Anjani Trivedi
TT

Just Like Jack Ma, China’s AAA Curve Vanishes

Just over three years ago, e-commerce giant Alibaba Group Holding Ltd. tapped corporate bond markets for $7 billion. The company offered investors up to 40-year debt, creating a benchmark for high-quality Chinese companies. Investors gobbled it up.

How times have changed. Alibaba has gone silent on the potential debt sale of as much as $8 billion that was expected this week, Bloomberg News reported Thursday. Prospective investors haven’t received a marketing memorandum yet — plans only emerged earlier this month — as the company and its affiliate Ant Group Co. deal with regulatory scrutiny, including alleged monopolistic practices. Chances are they don’t want the prospectus on display with fresh language on regulatory risks and other factors. Meanwhile, billionaire founder Jack Ma hasn’t been seen in public since Ant’s $35 billion initial public offering was scrapped in November.

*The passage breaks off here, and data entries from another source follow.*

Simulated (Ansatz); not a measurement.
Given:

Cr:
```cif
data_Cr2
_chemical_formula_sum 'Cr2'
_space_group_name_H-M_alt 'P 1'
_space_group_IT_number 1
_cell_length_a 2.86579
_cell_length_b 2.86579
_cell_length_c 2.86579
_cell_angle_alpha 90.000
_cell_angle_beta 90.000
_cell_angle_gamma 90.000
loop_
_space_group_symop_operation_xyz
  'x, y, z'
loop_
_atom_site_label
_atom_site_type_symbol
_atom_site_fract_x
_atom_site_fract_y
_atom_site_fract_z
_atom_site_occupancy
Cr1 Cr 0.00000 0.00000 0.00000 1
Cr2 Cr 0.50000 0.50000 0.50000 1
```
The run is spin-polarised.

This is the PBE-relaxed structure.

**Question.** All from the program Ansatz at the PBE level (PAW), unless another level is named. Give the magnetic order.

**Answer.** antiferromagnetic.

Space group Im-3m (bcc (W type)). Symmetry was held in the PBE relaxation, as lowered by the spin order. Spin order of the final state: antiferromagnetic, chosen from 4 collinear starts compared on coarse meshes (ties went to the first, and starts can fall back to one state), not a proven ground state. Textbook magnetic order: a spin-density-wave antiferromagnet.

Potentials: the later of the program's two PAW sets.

In addition to regulatory hurdles at home, Alibaba, along with fellow tech giant Tencent Holdings Ltd., faced the threat of an American investment ban. Although US officials deliberated, the Treasury Department blocked a Pentagon and State Department effort to add the firms to a list of companies considered to be linked to China’s military, lifting the additional looming risk. Search leader Baidu Inc. also escaped.

The 2017 debt sale was a high point for credit markets. Alibaba, close to the top of the quality scale, issued multi-tranche debt maturing at 5 1/2, 10, 20, 30 and 40 years, with the longest end yielding 1.58 percentage points over government debt at the time of issuance. By doing so, Ma’s baby had effectively created and extended a full, high-quality, corporate bond curve for Chinese companies. It was compared to tech behemoths in developed markets.

Every country needs a benchmark. In China, Alibaba could have been that. In the 1950s and 60s, when government bond markets weren’t as developed and deep as now, US dollar bond investors relied on debt of top-rated companies like American Telephone and Telegraph Co. (now AT&T Inc.) to gauge future rate expectations. It wasn’t a promise that they would never default; however, they were considered stable and financially solid, much as Alibaba is today.

Such bonds help market efficiency. When a new issuer comes to market, investors look for comparisons to determine the right pricing. The presence of a blue chip like Alibaba makes that easier — the most liquid bonds aid in price discovery. In China, there isn’t much of this. Rating scales don't quite give investors a full sense of risk, with a changing regulatory landscape and hard-to-determine sovereign support. State backing or implicit guarantees used to give some confidence, but there’s now a big question mark as defaults rise. It’s hard to tell which government-owned enterprise is in Beijing’s favor and which isn’t.

Investors often turn to the likes of State Grid Corp. of China, which operates power lines for most of the country and is an active issuer with the same rating 1 as Alibaba. But it doesn't fully capture the reality of non-financial Chinese corporates. China won’t be turning the lights off any time soon. The finance ministry has tried to create a full curve for investment grade benchmark bonds in recent years by issuing US dollar debt. For now, the Alibaba anchor is all but gone.

Regulators have cast a pall over a potential corporate benchmark with the ructions at Alibaba and Ant. When it comes to investment grade, consistency matters. The uncertainty is going to be hard to quantify and no premium can fully capture it. Regardless of the countless risk factors laid out in the bond offering document in 2017, this shadow will hang over the market’s eventual maturity. Beijing has sent a message that no matter how high quality a company, hard-earned standing can be pulled from under its feet.

The takeaway: There are no real AAA ratings in China for now. Just like Jack Ma, today you’re in, tomorrow you’re out.